Savings Bank v. Fisher

HAYNES, C.

The defendant John C. Fisher on April 11, 1891, made and delivered to the defendant Mary C. Morse his promissory note payable one year after date, and on the same day executed to her a mortgage to secure the same. On July 17, 1891, said Mary C. Morse indorsed said note in blank to the plaintiff, and assigned to it said mortgage. This action was brought against Fisher and the appellants Mary C. Morse and her husband, E. W. Morse, to foreclose said mortgage, and to fix the liability of Mary C. Morse, as indorser and guar*antor, in case the mortgaged property should prove insufficient to satisfy the judgment. Findings were filed, and a decree entered foreclosing the mortgage, and directing that if, upon the sale of the mortgaged property, the proceeds should be insufficient to satisfy the amount found due the plaintiff, a deficiency judgment should be docketed against Fisher and said Mary C. Morse. Said Mary C. Morse and her husband appeal from the judgment and an order denying a new trial.
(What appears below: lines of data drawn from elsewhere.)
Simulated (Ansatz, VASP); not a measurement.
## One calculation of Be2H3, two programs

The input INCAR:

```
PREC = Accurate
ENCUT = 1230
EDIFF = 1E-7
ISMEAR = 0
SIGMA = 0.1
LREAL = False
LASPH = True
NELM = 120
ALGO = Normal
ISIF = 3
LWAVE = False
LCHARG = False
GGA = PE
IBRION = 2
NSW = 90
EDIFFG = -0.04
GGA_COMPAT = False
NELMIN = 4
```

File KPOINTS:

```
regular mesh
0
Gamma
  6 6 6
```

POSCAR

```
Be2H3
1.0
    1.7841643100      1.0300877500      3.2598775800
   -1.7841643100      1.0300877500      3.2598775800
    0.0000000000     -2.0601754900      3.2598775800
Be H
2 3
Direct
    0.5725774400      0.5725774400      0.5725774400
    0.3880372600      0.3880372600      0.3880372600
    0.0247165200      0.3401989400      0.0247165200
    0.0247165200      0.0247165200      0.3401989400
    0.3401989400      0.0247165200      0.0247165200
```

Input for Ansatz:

The complaint alleged that at the time Mary C. Morse indorsed said note and assigned said mortgage to the plaintiff she guaranteed the payment of the note, and waived demand and notice, by signing the following words stamped upon the back of the note, to wit: “For value received, I hereby guarantee the payment of the within note, principal, interest, and attorney’s fee, and waive presentation, demand, notice of nonpayment, and protest.” The defendants Mary C. and E. W. Morse demurred to the complaint upon several grounds, of *117which the following only need be noticed: (1) That several causes of action have been improperly united, in this: that an action for the foreclosure of a mortgage against Fisher has been united with an action against Mary C. Morse as guarantor; (2) that these separate causes of action have been united, but are not separately stated and numbered. The second alleged defect was also attacked by motion to require these causes of action to be separately stated.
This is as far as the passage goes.